Character Burning with 1 book

After a year of enthusing about Burning Empires, ripping off its mechanics for Exalted rules and con games, and quietly passing around the comics amongst potential players, I’m finally going to run the bloody thing.

I’ve got a tutorial planned out to teach the basics before world/character burning, but I’m a little concerned the book itself is going to bottleneck our character burning time as people flip back and forth between lifepaths, skills, traits etc. That’s not a slam on the book’s organisation, it’s natural for a system of this size. It’ll just be the first big game we’ve played in a while without 3+ copies of the core at the table.

Have you guys found any useful tricks for reducing reliance on a single copy of the book during character burning? Should I be buying a pdf and printing out lifepath/skill/trait chapters? Are there online resources I’ve overlooked?

Pass the book around in a circle. Each player picks one lifepath at a time, writes down all the relevant info, then passes the book to the next guy.

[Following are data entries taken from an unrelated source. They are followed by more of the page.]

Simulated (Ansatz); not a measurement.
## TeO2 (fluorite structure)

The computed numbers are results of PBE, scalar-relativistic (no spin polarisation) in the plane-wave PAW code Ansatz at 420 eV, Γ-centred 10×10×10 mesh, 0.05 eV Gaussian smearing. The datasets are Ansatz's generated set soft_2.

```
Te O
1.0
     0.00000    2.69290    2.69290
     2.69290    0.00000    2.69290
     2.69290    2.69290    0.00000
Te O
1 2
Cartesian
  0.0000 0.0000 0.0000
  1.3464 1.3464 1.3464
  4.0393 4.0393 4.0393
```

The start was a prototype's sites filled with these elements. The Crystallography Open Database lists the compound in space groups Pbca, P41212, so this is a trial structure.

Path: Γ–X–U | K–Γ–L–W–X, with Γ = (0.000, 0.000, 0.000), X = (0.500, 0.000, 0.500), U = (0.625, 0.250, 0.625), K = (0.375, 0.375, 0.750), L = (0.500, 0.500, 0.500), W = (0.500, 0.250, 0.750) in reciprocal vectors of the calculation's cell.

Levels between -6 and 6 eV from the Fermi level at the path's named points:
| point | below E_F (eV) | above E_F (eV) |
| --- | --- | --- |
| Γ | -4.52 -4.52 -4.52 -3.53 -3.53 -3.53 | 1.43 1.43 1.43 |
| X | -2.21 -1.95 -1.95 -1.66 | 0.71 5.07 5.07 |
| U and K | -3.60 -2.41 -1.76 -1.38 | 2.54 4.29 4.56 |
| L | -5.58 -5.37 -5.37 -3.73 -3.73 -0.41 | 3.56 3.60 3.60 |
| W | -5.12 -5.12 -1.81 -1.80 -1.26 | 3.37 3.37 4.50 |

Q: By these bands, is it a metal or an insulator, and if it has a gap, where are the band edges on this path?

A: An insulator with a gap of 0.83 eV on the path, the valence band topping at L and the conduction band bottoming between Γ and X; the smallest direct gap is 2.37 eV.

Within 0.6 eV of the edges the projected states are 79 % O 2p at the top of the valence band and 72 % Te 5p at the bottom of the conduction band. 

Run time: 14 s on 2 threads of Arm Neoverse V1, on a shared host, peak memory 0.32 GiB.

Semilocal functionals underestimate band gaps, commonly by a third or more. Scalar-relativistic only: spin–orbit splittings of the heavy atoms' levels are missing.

Concept is key here. Before you look at the book, people need concepts. If my concept is “Noble Lord fallen on hard times, stealing to get by” then I have at least 3-4 lifepaths already charted for me. If you have a strong concept, then the lifepaths chosen become very apparent.

Now, that being said, I still used both my book and a few printouts of the lifepaths of man so that the players could split into teams while building their characters. I also had them start at the end of the lifepaths, and work backwards. I highly suggest this, as working backwards is far easier than starting at Born whatever and trying to get to their concept’s end point.

As a GM, you’ve got characters of your own to create, but remember to keep poking people about what paths their taking, so that you can get some conversation regarding lifepath choices. Making characters should be a group activity, don’t have people huddled in corners planning their guy. Talk lots about lifepath choices, or conceptual hurdles, or skills. This includes, by the way, the GM getting some advice on his own characters.

And this is really important. I’m going to bold it. Have a copy of the skills required for each Maneuver action sitting on the table, and make sure everyone has skills that are on that maneuver. Nothing is more embarassing than not being able to do a Take Action, or a beginner’s luck test because no one thought to pick up Investigative logic or what have you.

With the PDF, you could just print a copy the LP section for each player. That’s what we did around here (before we had books).

-L

When printing the PDF, it prints really nicely at 2 pages per side (on letter-sized paper). That makes it the same size as the actual book.

Another tip, if the text/images look a bit grainy when printing, is to use Adobe’s advanced print option “print as image”.

Thanks guys, that’s solid advice. Time for me to pick up a pdf, I think :slight_smile:

Going backwards is a really good idea. I’ve been doing that for tutorial pregens and it’s made life a lot easier.